Media bosses from ABC, Nine and News Corp have called for reform to protect investigative journalism and whistleblowers, in the sake of public interest.
ABC managing director David Anderson, Nine CEO Hugh Marks and Michael Miller, Executive Chairman of News Corp Australasia, spoke at the National Press Club today.
Their address was couched as a united response to the recent Australian Federal Police raids on the ABC’s Ultimo office and the home of News Corp journalist Annika Smethurst.
ABC Managing Director David Anderson called on the Government to bolster protections for whistleblowers to safeguard the public right to know.
Anderson told the National Press Club today that urgent reform is needed to laws that inhibit the media’s ability to report on matters of public interest.
“The rhetoric of the importance of a free media to Australian democracy is not being matched by the reality,” he said. “Journalists are increasingly accused of crimes for performing their job. Whistleblowers, whose brave interventions are so important to identifying wrongdoing, run the risk of being cowed out of existence. Freedom of Information has failed to deliver transparency. Defamation laws appear only to protect the rich and powerful.”
Anderson’s address to the NPC outlined four key areas for urgent legal reform, including the need to decriminalise journalists and public interest whistleblowers, raising the bar for search warrants and protection of confidential sources, and breaking the culture of secrecy by overhauling the FOI system.
“While it is heartening to know that the Government regards a free media as a foundation stone of democracy, nowhere is that articulated or entrenched in law,” he said. “Decriminalising journalism is a mandatory first step…No one deserves to be punished for pursuing information that is clearly in the public interest.”

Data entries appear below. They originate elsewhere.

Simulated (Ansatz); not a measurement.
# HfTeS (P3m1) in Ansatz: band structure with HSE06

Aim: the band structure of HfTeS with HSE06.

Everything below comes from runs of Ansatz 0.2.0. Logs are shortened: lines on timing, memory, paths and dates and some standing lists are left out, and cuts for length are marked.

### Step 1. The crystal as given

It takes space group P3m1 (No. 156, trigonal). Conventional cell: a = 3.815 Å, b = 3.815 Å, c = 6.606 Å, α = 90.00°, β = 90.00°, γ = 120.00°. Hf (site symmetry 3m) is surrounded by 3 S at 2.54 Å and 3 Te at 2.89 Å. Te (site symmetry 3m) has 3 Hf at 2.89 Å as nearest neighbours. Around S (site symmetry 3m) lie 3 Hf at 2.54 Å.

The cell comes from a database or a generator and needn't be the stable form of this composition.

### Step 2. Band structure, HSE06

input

He added, “Journalists are increasingly accused of crimes for performing their job. Whistleblowers, whose brave interventions are so important to identifying wrongdoing, run the risk of being cowed out of existence. Freedom of Information has failed to deliver transparency. Defamation laws appear only to protect the rich and powerful.
“The confronting raids on ABC and News Corp have served at least one useful purpose, exposing the extent of deterioration in our public discourse.
“We are committed to working constructively with all sides of politics to identify areas of weakness and to push for meaningful, urgent reform. This reform must identify the areas where the balance between the public right to information and other priorities, like national security, has tipped too far. And to restore that balance.”
Nine CEO Hugh Marks said it was becoming more risky and more expensive to do journalism while bad legislation and over zealous officials were impacting whistle blowers and other confidential sources.
“First and foremost, our governments and institutions are becoming more secretive. Much too often these days the words ‘national security’ are conveniently invoked as a means of shutting down the flow of information and debate on the most spurious grounds. To spare serious examination, public ventilation or just garden variety embarrassment. It’s a twisted default position,” Marks said.
“The balance in the national security debate is now too weighted towards secrecy and away from the public’s right to know.
“Second, it’s the persecution of, and lack of protection for, legitimate whistle blowers. Whether they be from government. Or from industry. All too often brave people persecuted because our institutions don’t respect the public’s right to know. We should admire those who speak out over legitimate injustices. All too often it’s the way real change happens. Again for the benefit of the public.
“The balance for whistle blowers is too weighted against them speaking out – an action that is so incredibly hard to undertake in the first place.
“Third, it’s the way defamation laws and the implementation of those laws don’t achieve the outcomes they are meant to achieve. Yes, of course holding journalists to account is important. Rightly. Importantly. We should own our mistakes. But not to the extent where current defamations laws mean a journalist goes gets into the ring with the unscrupulous, the dishonest and the corrupt with two hands tied behind his or her back.”
Following the address the MEAA chief executive Paul Murphy said the raids had solidified concerns about the impact of national security laws by seeking to stifle public interest journalism.
“The reality is that legislative creep over a number of years has restricted the public’s right to know, criminalised journalism, and left whistleblowers exposed without adequate protection,” he said.
Michael Miller, Executive Chairman of News Corp Australasia said: “We support laws that keep Australia and journalists safe. We believe in being tough on terrorism and strong on border security. With the current laws, journalists, and even support staff, face jail for handling information which they may not even know is secret or sensitive. We do not accept that safety has to equal secrecy.”
The laws being called out by the media organisations for reform today are:
- The right to contest any kind of search warrant on journalists or news organisations before the warrant is issued.
- Public sector whistleblowers be adequately protected with current laws to be changed.
- A new regime that limits which documents can be stamped ‘secret’.
- A proper review of Freedom of Information laws.
- Journalists be exempted from the national security laws enacted over the last seven years that can put them in jail for just doing their jobs.
Federal president of MEAA’s Media section, Marcus Strom added, “If action is not taken now to reverse the worst of these laws, then our democracy itself is at risk.
“We call on the Government and Opposition to work together to provide protections for press freedom in the public interest.”